I want to maybe broaden the discussion to include Ontario, Saskatchewan, Alberta, northeast B.C., and wherever we have a robust oil and gas industry.
MP Barlow, we just talked about abandoned wells. Abandoned wells, or end-of-life wells, have actually been cemented. There's been money spent on them to put them to rest. Before they get to be abandoned, they're producing, so one of the easiest things to do is co-production. Have your cake and eat it too. Have the oil and gas still being produced and—as opposed to using the waste water as a waste and having to pay money to dispose of the waste hot water—actually use that hot water.
You can pipe hot water and keep its heat anywhere from three to 10 kilometres, but of course the piping costs would be fairly high, or you can bring people to your wells. If you think about these oil and gas wells, they're already on farmers' fields. They're not in urban centres. They're in the agricultural areas of our country. Asking the agriculture industry to do more with what is already on their land to begin with, through co-production, would be a wonderfully low-hanging-fruit activity. It would increase the economy of the wells. Now they're not just selling oil and gas, they're probably selling CO2 credits as well as the heat, and also perhaps paying the farmer some more royalties or rent for the infrastructure on their land.

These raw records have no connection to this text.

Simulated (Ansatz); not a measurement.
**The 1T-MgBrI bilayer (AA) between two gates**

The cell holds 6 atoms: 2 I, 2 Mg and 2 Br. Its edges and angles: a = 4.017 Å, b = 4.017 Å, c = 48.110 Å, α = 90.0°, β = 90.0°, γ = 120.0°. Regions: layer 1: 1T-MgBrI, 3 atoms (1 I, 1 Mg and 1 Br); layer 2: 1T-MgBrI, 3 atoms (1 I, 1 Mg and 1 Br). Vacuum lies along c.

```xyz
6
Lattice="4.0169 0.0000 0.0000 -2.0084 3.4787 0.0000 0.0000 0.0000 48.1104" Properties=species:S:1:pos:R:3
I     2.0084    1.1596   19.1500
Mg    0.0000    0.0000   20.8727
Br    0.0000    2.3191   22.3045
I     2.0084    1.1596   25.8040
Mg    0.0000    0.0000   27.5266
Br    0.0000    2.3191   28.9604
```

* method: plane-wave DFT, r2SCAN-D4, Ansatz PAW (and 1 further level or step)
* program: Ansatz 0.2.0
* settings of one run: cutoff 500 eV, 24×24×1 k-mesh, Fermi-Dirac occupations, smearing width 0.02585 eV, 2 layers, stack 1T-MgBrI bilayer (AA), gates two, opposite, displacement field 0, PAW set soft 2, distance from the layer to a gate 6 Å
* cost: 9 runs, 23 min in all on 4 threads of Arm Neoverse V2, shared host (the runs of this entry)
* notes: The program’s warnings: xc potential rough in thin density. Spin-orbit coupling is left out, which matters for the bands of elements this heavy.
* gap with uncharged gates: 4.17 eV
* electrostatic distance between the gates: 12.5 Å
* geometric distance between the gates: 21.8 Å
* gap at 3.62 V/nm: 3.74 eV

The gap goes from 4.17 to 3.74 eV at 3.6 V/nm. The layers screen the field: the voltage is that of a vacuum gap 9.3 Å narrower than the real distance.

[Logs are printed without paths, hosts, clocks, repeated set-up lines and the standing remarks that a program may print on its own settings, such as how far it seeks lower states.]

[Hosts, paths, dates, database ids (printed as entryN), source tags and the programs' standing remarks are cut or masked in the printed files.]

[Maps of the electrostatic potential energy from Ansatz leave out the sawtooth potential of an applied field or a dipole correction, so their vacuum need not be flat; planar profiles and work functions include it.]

Before we get to the abandoned ones, though, what happens with an oil and gas well is that if a company goes bankrupt—and there's lots of that going on right now—or even if the well itself waters out and it's the end of the life, they become suspended and possibly even orphaned. Those wells are still viable candidates, but the ownership or the economics can slip below zero. They're now negative. The idea of bringing the suspended and orphaned wells back to life by using them as renewable heat wells, or perhaps even electricity wells, just allows that infrastructure to be repurposed and those employees who are already working on the well to go back to their jobs.
Abandoned wells are a subset, but they're actually probably the hardest thing to do. They could be done once we get a vibrant industry going, with the co-production and the suspended and orphaned wells, which are growing in numbers as well—I think now we probably have more suspended wells than we do abandoned wells. Attacking that allows us to reimagine and rethink infrastructure.
Again, we can use those exact same workers. For sure, we can do it in Alberta—and we thank MP Jeneroux for having the foresight to represent that initiative—but it also can be used in Ontario, Saskatchewan, northeast B.C., and anywhere we have the oil and gas infrastructure right now.